Suppose we wish to solve

\[A x = b\]

but only have the ability to apply the action of the \(A\) (we do not have access to its entries). A general approach is to work with approximations in a Krylov subspace, which has the form

\[ K_n = \big[ b \big| Ab \big| A^2 b \big| \dotsm \big| A^{n-1} b \big] . \]

This matrix is horribly ill-conditioned and cannot stably be computed as written. Instead, we seek an orthogonal basis \(Q_n\) that spans the same space as \(K_n\). We could write this as a factorization

\[ K_n = Q_n R_n \]

where the first column \(q_1 = b / \lVert b \rVert\). The \(R_n\) is unnecessary and hopelessly ill-conditioned, so a slightly different procedure is used.

Arnoldi iteration#

The Arnoldi iteration applies orthogonal similarity transformations to reduce \(A\) to Hessenberg form, starting from a vector \(q_1 = b/\lVert b \rVert\),

\[ A = Q H Q^T . \]

Let’s multiply on the right by \(Q\) and examine the first \(n\) columns,

\[ A Q_n = Q_{n+1} H_n \]

where \(H_n\) is an \((n+1) \times n\) Hessenberg matrix.

GMRES#

\[ A Q_n = Q_{n+1} H_n \]

GMRES (Generalized Minimum Residual) minimizes

\[ \lVert A x - b \rVert \]
over the subspace \(Q_n\). I.e., \(x = Q_n y\) for some \(y\). By the Arnoldi recurrence, this is equivalent to
\[ \lVert Q_{n+1} H_n y - b \lVert \]
which can be solved by minimizing
\[ \lVert H_n y - Q_{n+1}^T b \rVert . \]
Since \(q_1 = b/\lVert b \lVert\), the least squares problem is to minimize
\[ \Big\lVert H_n y - \lVert b \rVert e_1 \Big\rVert . \]
The solution of this least squares problem is achieved by incrementally updating a \(QR\) factorization of \(H_n\).

Notes#

  • The solution \(x_n\) constructed by GMRES at iteration \(n\) is not explicitly available. If a solution is needed, it must be constructed by solving the \((n+1)\times n\) least squares problem and forming the solution as a linear combination of the \(n\) vectors \(Q_n\). The leading cost is \(2mn\) where \(m \gg n\).

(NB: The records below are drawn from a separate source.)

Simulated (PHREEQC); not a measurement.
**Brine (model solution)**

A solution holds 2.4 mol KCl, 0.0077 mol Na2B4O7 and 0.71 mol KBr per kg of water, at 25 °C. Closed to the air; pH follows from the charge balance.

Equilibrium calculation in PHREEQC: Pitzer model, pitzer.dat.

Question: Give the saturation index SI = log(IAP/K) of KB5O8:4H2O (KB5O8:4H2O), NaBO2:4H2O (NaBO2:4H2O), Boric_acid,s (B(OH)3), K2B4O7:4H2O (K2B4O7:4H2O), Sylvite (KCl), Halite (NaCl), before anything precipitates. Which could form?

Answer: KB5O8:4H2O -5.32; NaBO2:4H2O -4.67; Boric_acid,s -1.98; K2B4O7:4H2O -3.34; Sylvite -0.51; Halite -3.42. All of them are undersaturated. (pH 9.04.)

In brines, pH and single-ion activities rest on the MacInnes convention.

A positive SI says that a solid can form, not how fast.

  • The residual vector \(r_n = A x_n - b\) is not explicitly available in GMRES. To compute it, first build the solution \(x_n = Q_n y_n\).

  • GMRES minimizes the 2-norm of the residual \(\lVert r_n \rVert\) which is equivalent to the \(A^T A\) norm of the error \(\lVert x_n - x_* \rVert_{A^T A}\).

More notes on GMRES#

  • GMRES needs to store the full \(Q_n\), which is unaffordable for large \(n\) (many iterations). The standard solution is to choose a “restart” \(k\) and to discard \(Q_n\) and start over with an initial guess \(x_k\) after each \(k\) iterations. This algorithm is called GMRES(k). PETSc’s default solver is GMRES(30) and the restart can be controlled using the run-time option -ksp_gmres_restart.

  • Most implementations of GMRES use classical Gram-Schmidt because it is much faster in parallel (one reduction per iteration instead of \(n\) reductions per iteration). The PETSc option -ksp_gmres_modifiedgramschmidt can be used when you suspect that classical Gram-Schmidt may be causing instability.

  • There is a very similar (and older) algorithm called GCR that maintains \(x_n\) and \(r_n\). This is useful, for example, if a convergence tolerance needs to inspect individual entries. GCR requires \(2n\) vectors instead of \(n\) vectors, and can tolerate a nonlinear preconditioner. FGMRES is a newer algorithm with similar properties to GCR.

Condition numbers for matrices#

We may have informally referred to a matrix as “ill-conditioned” when the columns are nearly linearly dependent, but let’s make this concept for precise. Recall the definition of (relative) condition number:

\[ \kappa = \max_{\delta x} \frac{|\delta f|/|f|}{|\delta x|/|x|} . \]

We understood this definition for scalar problems, but it also makes sense when the inputs and/or outputs are vectors (or matrices, etc.) and absolute value is replaced by vector (or matrix) norms. Consider matrix-vector multiplication, for which \(f(x) = A x\).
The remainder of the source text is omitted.